Jim McGuinn, on the other hand, has not only survived, but thrived, in his odd way. Originally a follower of the Subud religion (an Indonesian sect - his Subud beliefs caused him to change his name from Jim to Roger when his son was born, but I can’t really say why), McGuinn was the only member of The Byrds to feature in all of its varied iterations. He later became a born-again Christian, but those beliefs seem to have flagged eventually as well. For one reason or another, though, he managed to avoid wretched excess and in his later years has been doing excellent small solo shows. There’s a great one that came out in 2004, Live in Spain, which you can find on iTunes. Another terrific solo album is Back From Rio (a name intended as a joke to those who might remember that fans used to think that (a) Roger McGuinn was Jim’s brother and (b) Jim had gone to Rio - I’m not making this up), which features Tom Petty. Which is only right, since Tom Petty owes his career success to The Byrds.

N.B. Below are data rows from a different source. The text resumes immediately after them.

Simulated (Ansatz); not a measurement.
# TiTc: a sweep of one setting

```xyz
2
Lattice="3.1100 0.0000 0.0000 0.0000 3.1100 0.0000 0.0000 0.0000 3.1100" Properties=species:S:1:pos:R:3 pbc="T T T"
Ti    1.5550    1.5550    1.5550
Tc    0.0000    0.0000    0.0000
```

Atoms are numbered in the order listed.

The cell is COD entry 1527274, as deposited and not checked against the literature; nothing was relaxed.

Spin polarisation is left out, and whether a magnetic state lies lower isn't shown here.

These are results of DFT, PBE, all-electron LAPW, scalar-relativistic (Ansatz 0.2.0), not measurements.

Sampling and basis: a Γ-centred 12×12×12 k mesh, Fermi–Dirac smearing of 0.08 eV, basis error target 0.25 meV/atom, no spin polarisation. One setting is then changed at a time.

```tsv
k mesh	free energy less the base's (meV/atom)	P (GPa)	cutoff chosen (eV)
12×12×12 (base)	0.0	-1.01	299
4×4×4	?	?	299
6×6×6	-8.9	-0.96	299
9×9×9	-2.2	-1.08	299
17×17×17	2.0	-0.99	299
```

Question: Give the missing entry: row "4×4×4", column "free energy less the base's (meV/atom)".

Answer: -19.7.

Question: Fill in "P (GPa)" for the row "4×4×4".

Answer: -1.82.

Jim/Roger McGuinn started out as a folkie and, though he played for Bobby Darin and hung out with The Beatles (George Harrison based “If I Needed Someone” on The Byrds’ “Bells of Rhymney” - the Byrds tried really hard to pronounce all the Welsh names in that song correctly, except, as turned out, for RHYMNEY, a word they mispronounced for years), he remains in many ways devoted to folk song. In 1995 he started recording folk songs and posting them on the internet at the rate of one a month. The collection, which is now quite large, can be found on McGuinn’s Folk Den, which has music, lyrics, and occasionally a little essay about each song. (Lawyers, please don’t call me, the songs are all out of copyright and McGuinn’s performances are licensed to users of the web site.) You can find the Folk Den here:
http://www.ibiblio.org/jimmy/folkden-wp/
It’s really quite a remarkable effort to preserve American folk song. The sampling rate on the posted songs is small, I think 32kps, but they sound fine for casual listening. For afficionados, McGuinn sells 100 of these songs on a CD box set for $39.95 including shipping, with CD-quality sound.
[There is a lot more to say about The Byrds. For example, their first producer at Columbia was Terry Melcher, the son of Doris Day. Melcher had briefly known Charles Manson through their common friend Dennis Wilson of The Beach Boys. Melcher had recently resided in the house where Sharon Tate - a/k/a Mrs. Roman Polanski - was murdered by the Manson Family, and some think that Manson had targeted Melcher, who had declined to produce Manson’s songs. Melcher sure thought so - he was not without a bodyguard for a year after the Tate-LaBianca murders. Circulating on the internet are session tapes of Melcher’s interesting recording sessions with The Byrds, notably their first two superb albums. Melcher died not so long ago of melanoma. Alright, enough already; perhaps more another time.]
1 Comment
October 11th, 2008 at 4:42 pm
My God! I come here to see if there is any legal comment on the Monegan termination and investigation…and I get an article on the Byrds. Thank you. I was immediately plunged into a flashback of the Cinnamon Cinder in 1968 and am now going to bed.